The Criminal Kind: Ken Bruen

March 22, 2012

Headstone by Ken Bruen

“TAYLOR, I HEARD YOU WERE DEAD” yells a cabbie in Ken Bruen’s ninth Jack Taylor novel, Headstone. Bruen’s series detective has endured enough booze, coke, beatings, and bruises to bury most of his private eye predecessors, but like a hardboiled Sisyphus, Taylor’s eternal punishment is to push bottles back-and-forth across a bar, taking cases as they come, seeking atonement that’s always out of reach, and accepting yet another glass of Jameson as a consolation prize.


Bruen first introduced Taylor in 2001’s The Guards, a boldly stylized and unapologetically poetic crime novel. Bruen’s voice is unmistakable: finely chiseled paragraphs that more closely resemble verse than prose — until you read it out loud, that is. Then you hear the natural cadence and conversational rhythm of his words. Taylor, too, is a one-of-a-kind character. Apathy, booze, and cynicism are the standard PI’s ABCs, but Bruen’s detective takes things to a whole new level. An ex-member of the Irish Guard, booted out for numerous alcohol-related infractions, Taylor passes his days and nights at the pub, pissing people off, getting into fights, and obsessively discussing music, film, and literature, stopping only when he blacks out or is offered a job. He spends as little time detecting as possible — a couple phone calls (often handled by friends) and a few intrusive questions to suspicious parties normally clear things up. It’s Taylor’s lovably cynical personality, rather than the mystery, that drives the story forward, along with his colorful, boisterous cast of cronies and fellow drinkers.

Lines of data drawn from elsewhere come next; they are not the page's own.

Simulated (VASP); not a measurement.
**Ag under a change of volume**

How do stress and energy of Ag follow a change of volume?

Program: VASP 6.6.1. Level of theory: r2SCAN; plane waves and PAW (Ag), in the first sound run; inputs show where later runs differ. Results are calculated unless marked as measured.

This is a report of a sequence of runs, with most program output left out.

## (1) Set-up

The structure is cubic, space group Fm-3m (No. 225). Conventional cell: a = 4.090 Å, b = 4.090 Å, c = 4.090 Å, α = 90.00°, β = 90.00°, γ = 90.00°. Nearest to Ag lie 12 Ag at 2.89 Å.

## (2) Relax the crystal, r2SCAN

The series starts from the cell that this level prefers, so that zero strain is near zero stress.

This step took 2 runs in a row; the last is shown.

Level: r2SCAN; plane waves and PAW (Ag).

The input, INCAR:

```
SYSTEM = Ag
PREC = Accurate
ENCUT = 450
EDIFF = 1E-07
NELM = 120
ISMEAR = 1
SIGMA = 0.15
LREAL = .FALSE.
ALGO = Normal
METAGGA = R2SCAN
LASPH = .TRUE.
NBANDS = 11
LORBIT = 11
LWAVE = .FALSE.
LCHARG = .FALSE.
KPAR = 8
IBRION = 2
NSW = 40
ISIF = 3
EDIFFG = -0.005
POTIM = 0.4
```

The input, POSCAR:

In Headstone, Taylor is the latest recipient of an anonymous package containing only a symbolic headstone. The previous recipients — an elderly priest, a young man with Down Syndrome, and an openly gay member of the Irish Guard — all met with savage, unexplained violent attacks. The only clue Taylor has to go on is a young girl who asks for help finding her missing brother, whom fans will recognize as the disturbed swan killer from 2002’s The Killing of the Tinkers. Taylor would spend more time working on the case, but he has his hands full with a job tracking down an AWOL priest who ran off with the church’s till. Meanwhile, headstone-related attacks continue to plague Galway, and Taylor can’t put off the mystery any longer; he must locate the attackers before the violence claims any more innocent victims.


Bleaker than David Goodis, colder than Derek Raymond, and funnier and more violent than Richard Stark, Ken Bruen is among the most original and innovative noir voices of the last two decades. Headstone may be ninth in the series, but it is clear that Bruen and his star Jack Taylor are far from running out of steam. And with three movie adaptations made from his work over the last year, Bruen’s career could be getting the big push he so deserves. Unfortunately, the movies themselves are a mixed bag. London Boulevard, opening in November, stars Colin Farrell and Keira Knightly, and is directed by William Monahan (screenwriter ofThe Departed), but it’s so soft around the edges it comes off as noir-lite; Blitz, which went straight to DVD, stars Jason Statham and is an all-around stronger film, with a potent mix of sarcastic humor and action heroism; and The Guards, a made-for-television German-Irish co-production, has no announced plans for U.S. distribution. Fans will have to wait a little longer for the perfect cinematic Bruen adaptation.